StrategyNetflix vs Blockbuster and the comforting narrative we tell ourselves

Netflix vs Blockbuster and the comforting narrative we tell ourselves

I was working with the board and senior management of a radio station last Friday on their strategy. The inevitable topic of digital disruption came up. It’s clear radio is going to look very different over the next decade, but the question no one can answer is what will it look like and when?

Of course there are some principles here, which are probably the topic of a future post, about predicting the future. In fact I’ve blogged about this already. But in this domain of technology’s impact on traditional industries (media, finance, transport, retail etc) it’s safe to say that technology takes longer to bite than many expect, but its eventual impacts are far more profound than many predict.

Anyway in this workshop we started discussing the classic Netflix vs Blockbuster cautionary tale. This has become something of a business moral fable in recent times. You know how it goes. Blockbuster was caught wrong-footed by video streaming services. It could have bought Netflix for $50m in the mid 2000s, but it didn’t, because Blockbuster misnamed the business it saw itself in. It was actually in the entertainment distribution and curation business, but it thought it was in the physical retail business (with its emphasis on turning its stores into convenience shops). Variations on this moral tale include: management wasn’t competent enough to see the inevitable endgame; no-one wanted to disrupt the H1 business of physical stores and hasten their demise; etc.

And then the morality tale turns to Netflix. It had started as a business mailing out DVDs, with no late fees. It had then disrupted itself to become a streaming business of other people’s content. And then it disrupted itself again to become a production house and produce its own content (Frank Underwood being the best character to emerge from their stable so far without doubt!). In this tale, Netflix management is competent, far sighted, courageous.

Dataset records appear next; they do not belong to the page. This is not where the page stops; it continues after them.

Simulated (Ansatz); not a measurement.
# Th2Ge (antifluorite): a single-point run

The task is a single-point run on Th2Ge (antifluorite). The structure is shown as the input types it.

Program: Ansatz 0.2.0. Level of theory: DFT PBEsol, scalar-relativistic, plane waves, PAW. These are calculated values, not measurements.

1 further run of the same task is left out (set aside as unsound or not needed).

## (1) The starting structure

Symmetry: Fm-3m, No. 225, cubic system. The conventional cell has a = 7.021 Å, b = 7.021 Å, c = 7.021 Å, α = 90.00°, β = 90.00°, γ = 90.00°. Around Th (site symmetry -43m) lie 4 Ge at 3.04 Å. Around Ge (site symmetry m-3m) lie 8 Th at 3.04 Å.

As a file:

All of this may be true. But I can’t help thinking that as we try to tell ourselves this story to discomfit ourselves (“don’t be like Blockbuster’s management”) we are at the same time actually doing the opposite. It’s kind of comforting to tell ourselves that Blockbuster’s management was too incompetent to see the end game. Too timid to disrupt their physical stores. Too obtuse to know what business they were actually in. It’s comforting to say: “We are not like that. We are smarter, more far seeing, more courageous than Blockbuster’s management. Their fate isn’t ours. In fact, we are like Netflix’s management – agile, far seeing, brave enough to blow up our own business to let new growth bloom.”

Well. I’m not so sure. I suspect it’s arrogant in the extreme to assume Blockbuster’s management wasn’t competent. And more arrogant to assume that we are smarter than them.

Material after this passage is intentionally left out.